What should go in the io module documentation?


#1

Hey everyone! Now that the new io has landed, I wanted to request some feedback from yinz.

std::old_io has a bunch of examples at the module level: http://doc.rust-lang.org/nightly/std/old_io/index.html

I’m going to be starting to write API docs for std::io this week. What do you think of these common actions at the module level? Is the list good? Should I use other examples? Are any of these too obscure to go here?

Also, thoughts about what I should document first would be welcome. Thanks!


#2

I think that std::io should provide a lot of high-level documentation along the lines of goals, principles, organization, etc, rather than specific examples per se. I would personally prefer to see the examples on the methods themselves rather than the top-level module docs (although I’m sure that at least one example would be nice!).

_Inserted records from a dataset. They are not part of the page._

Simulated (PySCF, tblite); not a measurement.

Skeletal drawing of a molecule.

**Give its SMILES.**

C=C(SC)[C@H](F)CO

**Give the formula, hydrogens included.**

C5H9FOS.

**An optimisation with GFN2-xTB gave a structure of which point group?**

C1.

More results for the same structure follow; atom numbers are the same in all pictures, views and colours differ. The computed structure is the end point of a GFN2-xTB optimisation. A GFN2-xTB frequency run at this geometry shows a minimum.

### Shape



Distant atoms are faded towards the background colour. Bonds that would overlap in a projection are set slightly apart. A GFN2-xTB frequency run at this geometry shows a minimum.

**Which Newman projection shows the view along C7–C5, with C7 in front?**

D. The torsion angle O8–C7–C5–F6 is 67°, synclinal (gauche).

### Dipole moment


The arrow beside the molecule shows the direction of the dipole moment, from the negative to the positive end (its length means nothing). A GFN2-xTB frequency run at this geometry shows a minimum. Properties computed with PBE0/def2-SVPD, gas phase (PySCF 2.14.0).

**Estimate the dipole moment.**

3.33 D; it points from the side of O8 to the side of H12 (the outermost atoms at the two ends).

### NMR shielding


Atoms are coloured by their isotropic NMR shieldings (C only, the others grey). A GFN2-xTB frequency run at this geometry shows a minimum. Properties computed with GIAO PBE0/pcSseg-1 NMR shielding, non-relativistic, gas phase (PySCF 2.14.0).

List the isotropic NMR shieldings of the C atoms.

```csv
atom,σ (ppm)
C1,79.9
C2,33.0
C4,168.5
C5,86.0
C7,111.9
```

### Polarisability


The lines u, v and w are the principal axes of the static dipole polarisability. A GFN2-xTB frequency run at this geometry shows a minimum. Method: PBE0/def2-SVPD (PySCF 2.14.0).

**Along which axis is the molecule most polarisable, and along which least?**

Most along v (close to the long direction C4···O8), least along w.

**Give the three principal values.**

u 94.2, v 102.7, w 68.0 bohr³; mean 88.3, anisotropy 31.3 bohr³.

Some topics I might expect to be explained are:

  • What Read and Write are
  • Principles of non-lossy methods, cross-platform-ness, and predictability
  • Where to find filesystem and networking functionality
  • Where to find platform-specific functionality
  • Common adapters/types defined in std::io. For example the primitive impls on &[u8] and Vec<u8> should be explained, along with structures like Cursor, Buf{Reader,Writer},io::{sink, empty, repeat}, etc.

#3

I just skim read through RFC 517 and some of the associated pull requests. I made notes on areas that were not familiar. If you don’t understand something I’ve interpreted below then perhaps focus on that area to decrease the barrier to entry. I would greatly appreciate comments/feedback to fix anything I’ve incorrectly interpreted:

  • Rust’s IO Story
    • Phase 1 Definition - libuv-style (i.e. pure green-threaded model)
      • Phase 1 Details
        • ‘librustuv’ and ‘libuv’ are based on POSIX mold (Portable Operating System Interface) lacked cross-platform platform-specific APIs
      • Note: “Green” Threads can run a single thread simultaneously across Multiple-CPUs
    • Phase 2 Definition - ???-style (i.e. dual green/native model)
      • Question 2.10: What is the style of this second phase known as?? (i.e. non-libuv-or-native-style?)
      • Phase 2 Details:
        • Includes removal of the Runtime System Crate (librustct) from Rust’s Standard Library (enabling the Rust’s Standard Library to support both green and native threading). Alternative is to provide Tooling and Best Practices, including a potential Log Crate to handle logging separately
        • Includes moving the libgreen Crate (currently in ‘tree’) into an External Library (separate Cargo Package)
      • Note: “Native” Threads only run on a Single CPU
    • Phase 3 Definition (i.e. Rust 1.0) - libnative - pure native model (the kernel)
      • Question 3.05: Why is Rust 1.0 going to be the result of an evolution from “Green” (supporting Multi-CPU on single thread) to “Native” (supporting only Single CPU)? Why not the other way around?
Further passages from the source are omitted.